One common question raised while dealing with any SaaS architecture is “What kind of design should I follow for my Data isolation?” . Should I go for an isolated database for every customer or should there be a shared database / shared table for all customers.
To take a decision on data isolation you should ask the following questions:
- Will my customers be willing to share the data with other customers or is it a big no?
- Do my customers demand access to the database?
- Will my customers need the option to individually backup and restore the data at any point in time?
- Is the data volume high for all customers?
- Will the workload from all my customers be high and at the same time(concurrency)?
If your answer to question 1 is an Yes, then you might not have an option but to provide those customers an isolated database.

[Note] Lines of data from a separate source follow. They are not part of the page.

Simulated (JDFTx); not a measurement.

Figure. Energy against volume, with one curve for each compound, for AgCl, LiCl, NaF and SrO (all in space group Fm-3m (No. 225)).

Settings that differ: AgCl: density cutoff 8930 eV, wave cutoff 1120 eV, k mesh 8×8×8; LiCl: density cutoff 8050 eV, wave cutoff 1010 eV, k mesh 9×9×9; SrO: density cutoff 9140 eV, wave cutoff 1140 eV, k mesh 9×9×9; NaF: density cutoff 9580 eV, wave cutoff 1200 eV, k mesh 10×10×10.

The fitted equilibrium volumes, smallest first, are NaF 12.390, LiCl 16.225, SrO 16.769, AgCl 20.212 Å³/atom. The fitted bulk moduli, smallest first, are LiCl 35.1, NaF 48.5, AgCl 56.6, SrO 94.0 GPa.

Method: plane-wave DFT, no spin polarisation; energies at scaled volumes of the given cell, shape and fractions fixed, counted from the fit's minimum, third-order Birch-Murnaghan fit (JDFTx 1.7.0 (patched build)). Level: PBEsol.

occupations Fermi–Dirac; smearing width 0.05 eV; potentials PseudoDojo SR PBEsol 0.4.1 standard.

If your answer to question 2 is an Yes, you might need to go for an isolated database. Having said that please note that it is a very bad practice and a big blunder to open up the data environment to the customer and it is wise to stay away from it. Usually customers would need data access to backup the data regularly and sync to their on-premise environment or when they need to create their custom reports.
A better way to handle this would be to provide data export files and APIs through which they can sync the data with the on-premise data and as for the custom reports have a custom report builder capability within the product itself.
If your answer to question 3 is an Yes, while it is easy to achieve this in a isolated database, you can still achieve this in a shared table by building an utility.
If your answer to question 4 and 5 is an Yes, you might have to do a capacity planning using workload and storage for your customers and see if combining customers data makes sense from a performance perspective. In a shared table scenario you typically shard the data based on tenant. If you end up with one shard for each customer then going for a shared table makes no sense. A shared table scenario makes much sense from a performance perspective only for the following scenarios,
- When you have many customer with lesser or medium volume of data
- When the workload of the customer is spread at different times
- When the data volume and workload pattern is different between different customers
Never the less an ideal option in SaaS would be to go for a hybrid model where you completely design for a shared table approach but have an option to isolate specific customers on a need basis as you are always going to have a mix of customers. If you are designing for sharding by tenants you can easily achieve the hybrid option.